Much progress has been made in DC in the recovery of stolen and abandoned bikes and on the impounding of bicycles over the last few years.
In 2006, the rules for impounded bicycles were changed. They set a 30 day time limit for declaring a bike abandoned and required a 10 day warning period. They also removed the requirement that a bond be posted to recover a bicycle. Impounded bikes are handled by DDOT.
The Bicycle Registration Reform Act of 2007 removed the requirement that bikes be registered - thereby removing the primary vehicle under which the police seized bicycles - and it required the police to check the registration number and serial number of any bicycle recovered by the Metropolitan Police Department against all national bicycle registries.
But more can be done.
It may not require a change in law, but rules should be set up for the treatment of recovered (by DDOT or MPD) bicycles.

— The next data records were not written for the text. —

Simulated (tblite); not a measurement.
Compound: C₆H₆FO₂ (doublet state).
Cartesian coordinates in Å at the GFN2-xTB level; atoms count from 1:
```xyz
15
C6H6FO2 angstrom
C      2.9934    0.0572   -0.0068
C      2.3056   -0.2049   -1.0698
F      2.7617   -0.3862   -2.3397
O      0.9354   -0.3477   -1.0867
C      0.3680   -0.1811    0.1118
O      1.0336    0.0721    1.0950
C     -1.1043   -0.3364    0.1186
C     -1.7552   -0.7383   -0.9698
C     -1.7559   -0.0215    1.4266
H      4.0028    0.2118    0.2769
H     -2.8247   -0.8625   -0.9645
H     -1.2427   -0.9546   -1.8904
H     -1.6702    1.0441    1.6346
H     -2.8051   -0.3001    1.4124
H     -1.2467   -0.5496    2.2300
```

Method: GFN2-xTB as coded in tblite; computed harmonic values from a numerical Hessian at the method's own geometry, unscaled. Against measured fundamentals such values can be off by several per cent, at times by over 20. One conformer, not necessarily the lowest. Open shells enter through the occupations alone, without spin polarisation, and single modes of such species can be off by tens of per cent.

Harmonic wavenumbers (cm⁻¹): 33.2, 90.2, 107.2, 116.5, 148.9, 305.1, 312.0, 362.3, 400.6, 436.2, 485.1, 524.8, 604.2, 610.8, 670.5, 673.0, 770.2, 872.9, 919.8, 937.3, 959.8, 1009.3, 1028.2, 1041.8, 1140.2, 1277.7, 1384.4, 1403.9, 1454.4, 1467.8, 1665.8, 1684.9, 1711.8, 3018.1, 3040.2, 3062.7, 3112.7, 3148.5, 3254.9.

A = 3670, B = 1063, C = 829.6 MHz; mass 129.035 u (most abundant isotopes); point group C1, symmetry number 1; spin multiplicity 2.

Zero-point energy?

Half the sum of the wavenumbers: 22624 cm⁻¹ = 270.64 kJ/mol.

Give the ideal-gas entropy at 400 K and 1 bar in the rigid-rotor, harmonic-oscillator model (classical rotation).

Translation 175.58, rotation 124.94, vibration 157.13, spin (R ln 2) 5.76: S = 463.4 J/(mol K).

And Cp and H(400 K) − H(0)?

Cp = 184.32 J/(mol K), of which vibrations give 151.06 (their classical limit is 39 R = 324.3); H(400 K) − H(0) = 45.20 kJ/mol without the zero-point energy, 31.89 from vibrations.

2. For bikes not returned under step one, a photo should be taken and placed on a district-run website where people who've had their bikes stolen or impounded can look for them. Arlington does this already, but they should make it search-able by serial number.
3. If they fail to return a bike in steps one and two in a reasonable time, the serial number should be recorded in a search-able online database along with the eventual fate of that bike. If the bike was auctioned, the owner should be able to receive the money it earned (less a possible fee). If it was donated, the owner should be able to get a receipt for tax purposes. If it was scrapped, maybe the owner should be able to grab another bike (or what is left of it) that is scheduled to be scrapped.
4. The MPD and DDOT should report the annual statistics on recovered bikes including total number, number returned, number auctioned, number donated and number scrapped - along with the registries used that year. I don't even know which ones they use (though I'm pretty sure the fee-based National Bike Registry is one of them). The report could also include photos of the bike.
The other jurisdictions could benefit from a similar system.
For a while I considered the idea that bike shops should have to register bikes when selling them. Then I thought, if you can't be bothered to enter your serial number into the free stolen bicycle registry or the $1 National Bike Registry's stolen bicycle registry, maybe you aren't concerned enough. Of course, not everyone has easy access to the internet, so perhaps the police could, in the process of taking a report on a stolen bike, offer to help people fill out the online form for the victim.